I am at times inspired by my dreams as well and will draw from memories of them. I have very unusual and twisting dreamscapes populated with unusual creatures, and most often I can remember my dreams with great clarity.
What size do you tend to work at? Do you have a preferred scale?
I prefer to work life sized, or larger. Obviously for illustration work and concept design projects I have to make smaller pieces, and many of the group shows that I take part in have size limits. However when given the chance I like to make my creatures life sized or as close to it as I can.
Your pieces feature meticulous lines and detail that also seem very flowing. Is your work mostly preconceived or do let a more natural and less structured process take course?
I have a fairly simple process for my work, it’s more of a free flow than a plan. While I do have a preconcieved concept for my pieces before I start them I don’t tend to do any preliminary sketching, I usually just go right to the paper and start working, I start by doing a loose sketch layer in pencil, then I ink it in, it’s with the ink that I fill in all of the detail work, and then I watercolor on top of the ink layer. I do a few layers of watercolor and then usually go back into it with more ink work and colored pencils.

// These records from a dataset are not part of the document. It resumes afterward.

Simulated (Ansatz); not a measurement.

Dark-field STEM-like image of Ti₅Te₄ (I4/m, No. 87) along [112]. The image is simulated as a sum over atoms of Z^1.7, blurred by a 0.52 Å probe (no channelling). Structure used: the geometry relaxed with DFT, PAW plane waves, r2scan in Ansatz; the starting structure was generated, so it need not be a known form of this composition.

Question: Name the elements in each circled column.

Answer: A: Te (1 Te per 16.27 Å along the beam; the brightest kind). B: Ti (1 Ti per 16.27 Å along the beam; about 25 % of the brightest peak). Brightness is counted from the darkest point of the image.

I sometimes think I should do more sketches to start, but I have a difficult time working on something that is too planned out, I also have a hard time not finishing something, so if I start a sketch I am liable to simply keep working on it until it’s a finished piece instead!
Do you have any advice for someone looking to become a visual artist such as yourself?
Be prepared to work hard, and be prepared to be rejected regardless of your hard work, and be prepared to keep on creating despite that rejection. It is not an easy path in life to take, very few artstis achieve over night success, it can be a very long road to actually make a living from you work, and even then it can be easy to get burned out. Still it’s something worth fighting for.
I recommend using social media to your advantage, as well as submitting to various art magazines, you never know what could happen or who might see your work, it’s a great way to reach wider audiences.
Also, and most importantly really, make sure you don’t let people take advantage of you, artwork is work, and many people demand that you give them work either for free, or so cheap it might as well be free, but don’t fall for it, no amount of “exposure” is worth giving away your livelihood, there seems to be a prevailing idea in our society that artwork shouldn’t cost money, or if it does it should be cheap, there is this idea that art isn’t really work somehow. Be wary of that, and make sure that you acknowledge that your art is worth something, that to create artwork is an act of labor as well as love.